I’m mostly using Houdini these days. But since modeling in Houdini is such a pain in the butt, I was thinking I could use Blender for that part of the process.
So one of the things I ran into right away is how does one quickly move or rotate the pivot to rotate a selection in Edit mode without jumping through all kinds of hoops ? In Houdini I can use “insert”, and in SI it was the the “Alt” to quickly adjust the pivot.

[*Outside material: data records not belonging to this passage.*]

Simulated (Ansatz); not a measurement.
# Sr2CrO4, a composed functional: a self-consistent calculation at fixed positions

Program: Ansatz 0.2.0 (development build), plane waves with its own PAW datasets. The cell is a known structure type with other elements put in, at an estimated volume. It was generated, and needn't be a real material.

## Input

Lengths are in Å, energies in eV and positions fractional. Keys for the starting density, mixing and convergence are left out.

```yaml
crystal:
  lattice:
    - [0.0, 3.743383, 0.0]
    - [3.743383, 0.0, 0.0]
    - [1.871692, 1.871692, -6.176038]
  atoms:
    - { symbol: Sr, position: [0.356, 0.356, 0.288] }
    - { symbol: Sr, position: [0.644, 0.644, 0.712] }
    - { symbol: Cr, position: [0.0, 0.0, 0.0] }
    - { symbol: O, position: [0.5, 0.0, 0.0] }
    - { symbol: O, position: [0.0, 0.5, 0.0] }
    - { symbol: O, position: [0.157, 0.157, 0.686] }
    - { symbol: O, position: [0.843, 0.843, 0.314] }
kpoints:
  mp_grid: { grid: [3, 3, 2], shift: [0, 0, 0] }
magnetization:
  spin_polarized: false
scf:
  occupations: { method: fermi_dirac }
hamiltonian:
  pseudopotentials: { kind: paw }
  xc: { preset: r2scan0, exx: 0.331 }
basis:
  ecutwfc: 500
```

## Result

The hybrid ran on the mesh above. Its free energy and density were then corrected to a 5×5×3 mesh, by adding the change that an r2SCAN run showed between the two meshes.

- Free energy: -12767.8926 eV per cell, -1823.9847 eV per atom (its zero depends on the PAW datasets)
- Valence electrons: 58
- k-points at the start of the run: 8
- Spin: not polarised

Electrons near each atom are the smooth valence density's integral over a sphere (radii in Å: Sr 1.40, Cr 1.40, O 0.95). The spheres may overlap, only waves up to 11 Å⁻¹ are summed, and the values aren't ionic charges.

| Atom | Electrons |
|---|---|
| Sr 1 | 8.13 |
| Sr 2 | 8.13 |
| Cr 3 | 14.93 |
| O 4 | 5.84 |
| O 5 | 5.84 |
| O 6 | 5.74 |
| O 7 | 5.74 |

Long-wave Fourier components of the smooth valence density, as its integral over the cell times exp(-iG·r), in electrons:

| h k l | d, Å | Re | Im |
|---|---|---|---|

The best way to do this in edit mode is by using the 3D cursor. https://imgur.com/a/wnVVgGb Here is where you are able to change what Blender is currently using as its pivot point. Change it to 3D Cursor, afterwards there will be two methods depending on use case. If you just want it in a general location just Shift - Left Click to place your cursor where your mouse is pointing. If you want it to be accurate, add a vertex or select an existing vertex at the intended pivot point, then press Shift - S and click on Cursor to Selected. Your pivot point while in Edit mode AND Object mode is now your 3D Cursor, this can be changed any time. When changing back to a default pivot mode I normally use bounding box so that it automatically keeps the pivot in the center of the object even if the objects origin isn’t centered. Also while in object mode, there is an option in the N-Panel to only move an objects origin, which can be useful for changing a pivot point while only in object mode.
Literally, the Period is the hotkey to the dropdown in the top of the 3d window.
I use Active Element a lot. Whatever Vertex is selected is the pivot point. Double Click a selected vertex to make it the active one.
If you press the hotkey (period) and twitch the mouse in the direction of the option you want it gets selected. Once you learn where the options are on that popup menu its super fast
I was kind of hoping I could prevent using this 3D Cursor to setup a “pivot” before rotating or scaling something, it’s very clumsy compared to simply adjusting the pivot while rotate or scale is still active. But I suppose that’s not possible in Blender ?
Also I was looking for something like “sticky keys” in Blender, where one could press and hold a key to temporarily activate a function while another one is still active, so you don’t have to switch between “select”…“translate”…“select”…etc. all the time.
I agree that it can be clumsy, It’s a shame you can’t move around the 3D cursor and you have to place it every time you use it. The other way to do with how you are explaining ( I think ) is by using the N-Panel. (Edit: first video was wrong I just pulled the first off google, this one is what im talking about) https://www.youtube.com/watch?v=Je7B0hpwpaE
I’m not sure what you mean in your second paragraph though. You can select your object and then press G to translate, similarly you can use S for scale and R for rotate.
You can move the cursor any time you wish…several ways…in Object mode, you can simply hold shift and right-click where you want in ( you can also turn on snapping and snap precisely)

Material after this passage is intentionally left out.